"I think that changing language can change behavior to some extent, but I don't think it changes thinking. And I think a lot of times changing language can be a way of hiding a continuance of behavior that ought to change."
this is interesting, talked to my friend about it last night, at first we both immediately thought 1984 and newspeak, and in case you don't know the idea was to bend the meanings of plenty, truth, ignorance, slavery, freedom to where they mean nothing or refer to a definition beneficial to the government. she posited that yes not knowing a term for freedom or gay or trans could lead one to not be capable of conceiving of it. I disagree however, imagine you are in a cage, you will still have a desire to get out and be free, regardless of knowing the word freedom. that does affect your ability to communicate those ideas or about them with others.
she mentioned how not having a word for something like gay or transgender could indicate a non accepting environment or potentially cause one of these people to not be able to "solidify their identity" or "adjust or come to terms with themselves". I disagree with a few of these notions, there would be no adjusting or coming to terms in a truly accepting environment, it would just be another mundane activity or another thing that someone does to groom or decorate themselves.

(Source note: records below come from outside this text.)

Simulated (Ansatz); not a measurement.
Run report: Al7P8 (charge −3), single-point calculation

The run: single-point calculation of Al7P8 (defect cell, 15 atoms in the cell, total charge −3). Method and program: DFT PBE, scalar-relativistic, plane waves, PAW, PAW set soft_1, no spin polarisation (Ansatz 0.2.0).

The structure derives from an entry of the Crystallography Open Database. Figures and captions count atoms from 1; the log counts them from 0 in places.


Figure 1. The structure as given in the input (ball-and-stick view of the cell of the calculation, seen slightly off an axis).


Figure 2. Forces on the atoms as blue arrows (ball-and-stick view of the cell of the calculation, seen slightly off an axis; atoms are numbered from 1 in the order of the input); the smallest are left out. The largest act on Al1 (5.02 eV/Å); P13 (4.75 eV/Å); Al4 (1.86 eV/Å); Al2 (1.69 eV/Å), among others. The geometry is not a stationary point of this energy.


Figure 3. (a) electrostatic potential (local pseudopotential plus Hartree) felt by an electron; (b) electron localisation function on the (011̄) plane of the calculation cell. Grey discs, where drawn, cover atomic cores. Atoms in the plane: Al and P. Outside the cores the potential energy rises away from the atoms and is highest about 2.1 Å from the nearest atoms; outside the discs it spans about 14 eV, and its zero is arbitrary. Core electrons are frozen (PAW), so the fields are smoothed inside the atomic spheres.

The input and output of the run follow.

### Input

in fact, I would bet that having words for these things significantly contributes these particular things to being a part of someones identity more so than any random thing they would like to do and do. or maybe the chicken came before the egg.
if one applies the same principle to race it honestly looks kind of ridiculous. "we should continue to have racial categories because that helps racial minorities to accept themselves for who they are". well that doesn't make any fucking sense, and kinda sounds racist. I would argue the categories of race and gender (as the role or behaviors you are expected to show) do a lot more harm than good even if those statements were true. it also shows how those categories have been reified by language. as dot said on a question I asked long ago, we could have just as easily grouped ourselves on something like hair color or eye color.
as for changing behavior in the long run, I do believe that over time continuing gendered pronouns but using them as people ask you to, will lead to an erosion in the importance of gender but perpetuates the idea that certain behaviors "add up" to being this or that identifying group. for that we would need totally gender neutral language which is a huge can of worms for any language other than English as ingrate mentioned. I also think it would take generations for reasons ingrate mentioned, but I do think that language would be the first step towards a world in which when a black and white person approach each other, they don't view that as being an important distinction, just like if another person has different eye colors they aren't a different "group". one could argue that cultural differences can be significant between races but I think this is actually a result of segregation be it enforced or not, not talking about a specific example, any of them. in fact, seeing behavioral, dress, taste in music, or food, as being things that add up to being a certain racial category isn't that far off from a group of expressions or physical characteristics making you a man or woman.
I'm not saying we should never talk about race, but when we do maybe work how we got here into the discussion and solution, instead of solutions that reinforce and perpetuate these categories.
with the romance languages, the perceived masculinity or femininity of the objects actually seems to not be so important always, example: dress in Spanish is vestidO, with an o, so actually calling them nouns that end in a, nouns that end in o, and irregular nouns, would take away the arbitrary assignment of gender to the sounds aahh and Oh. will I still think of it as masculine and feminine for the rest of my life? probably, but If I teach a young child using that language and that is all they are exposed to, I think they would find the assignment of gender quite ridiculous if introduced later on. actually you can see that in English speakers who know nothing of Spanish, when they hear nouns are all masculine or feminine, even pens and pencils, they are shocked and think its weird.